Magnification is simply a matter of occupying more space in the frame. Longer focal lengths, like the 90mm, will have narrower angles of view than wider lenses, and will therefore decrease the fields of view and yield higher magnification.
Compression is linked to magnification, because objects appear closer as they increase in size. When Kevin occupies almost the same width in the frame as Marion, he appears to be very close to her. So the narrow angle of view of the 90mm will appear to compress the distance between Marion and Kevin more than the wider angle of view of the 50mm.
It’s important to note that magnification and compression are created by camera distance for all three focal lengths, even though these artifacts are accentuated by the narrower angle of view of the 90mm.
11. Perspective and Focal-Length Personality
These tests reveal the quality of perspective as modulated by camera distance. In optics, perspective describes the transformation of imaged objects with focal length and distance. Another way of saying this is that perspective describes the way a lens renders space, with an impact on:
- how parallel lines are rendered
- the magnification of background elements
- the appearance of depth in the image
- the portraiture of the face
To me, angle of view and perspective define the “personality” of a focal length — what makes, say, a 24mm different from a 90mm. As noted above, you really need to see the camera move, or people move within the frame, to get a full appreciation of how a lens renders space.
12. The 24mm Personality
In order to emphasize the “personality” of the 24mm lens, we started on the 36x20 large format just 15” away from Marion.
As we move to 5’ with this wide-angle lens, the shape and look of Marion’s face is transformed.
This highlights how each focal length has its own way of rendering a face, and how its depiction of space and its portraiture can be radical at short distances.
(click image for larger size)
Briefly, our conclusions from these tests are:
A. At the same distance, larger formats imply longer lenses and therefore less depth of field.
B. At the same distance, large and small formats will offer similar compositions if you adjust focal length.

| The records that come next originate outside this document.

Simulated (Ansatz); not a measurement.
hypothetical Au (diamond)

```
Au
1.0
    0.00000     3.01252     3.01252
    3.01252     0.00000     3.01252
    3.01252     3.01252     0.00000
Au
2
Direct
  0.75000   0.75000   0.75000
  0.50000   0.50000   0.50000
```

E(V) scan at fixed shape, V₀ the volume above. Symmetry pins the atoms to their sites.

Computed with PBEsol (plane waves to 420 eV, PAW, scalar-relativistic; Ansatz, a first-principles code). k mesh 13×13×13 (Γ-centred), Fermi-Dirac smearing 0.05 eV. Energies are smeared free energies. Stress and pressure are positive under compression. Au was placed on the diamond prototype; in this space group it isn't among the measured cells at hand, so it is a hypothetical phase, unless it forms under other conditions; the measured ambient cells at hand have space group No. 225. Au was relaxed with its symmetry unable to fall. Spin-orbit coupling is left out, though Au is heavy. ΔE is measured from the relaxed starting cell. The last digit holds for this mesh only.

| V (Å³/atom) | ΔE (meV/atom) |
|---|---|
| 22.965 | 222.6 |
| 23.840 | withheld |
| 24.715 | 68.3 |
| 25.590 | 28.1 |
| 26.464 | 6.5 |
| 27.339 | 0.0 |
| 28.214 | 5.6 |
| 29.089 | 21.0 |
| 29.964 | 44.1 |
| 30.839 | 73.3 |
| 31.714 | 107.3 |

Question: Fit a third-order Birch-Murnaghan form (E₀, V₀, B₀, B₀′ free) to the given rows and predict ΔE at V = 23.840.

C. Changing camera distance while matching the foreground field of view will change the image perspective, and in particular background magnification and the apparent depth of the space in the frame.
D. Therefore the camera distance to subject is key to the perspective of the image.
Thanks to ASC associate Dan Sasaki, vice president of optical engineering at Panavision, for his keen insights; Dan has worked with me on Panavision white papers that I have written about related topics.
Thanks to Andrew Young at Panavision.
Thanks also to Markus Förderer, BVK; Edu Grau; and Ellen Kuras, ASC, who participated in a Panavision workshop that I organized during the 2015 edition of Camerimage, with similar themes of format comparisons.
Thanks too to Gerhard Baier, Rainer Hercher and Tommaso Vergallo from CW Sonderoptic, for the loan of a Leica SL and 24-90mm zoom lens for the tests.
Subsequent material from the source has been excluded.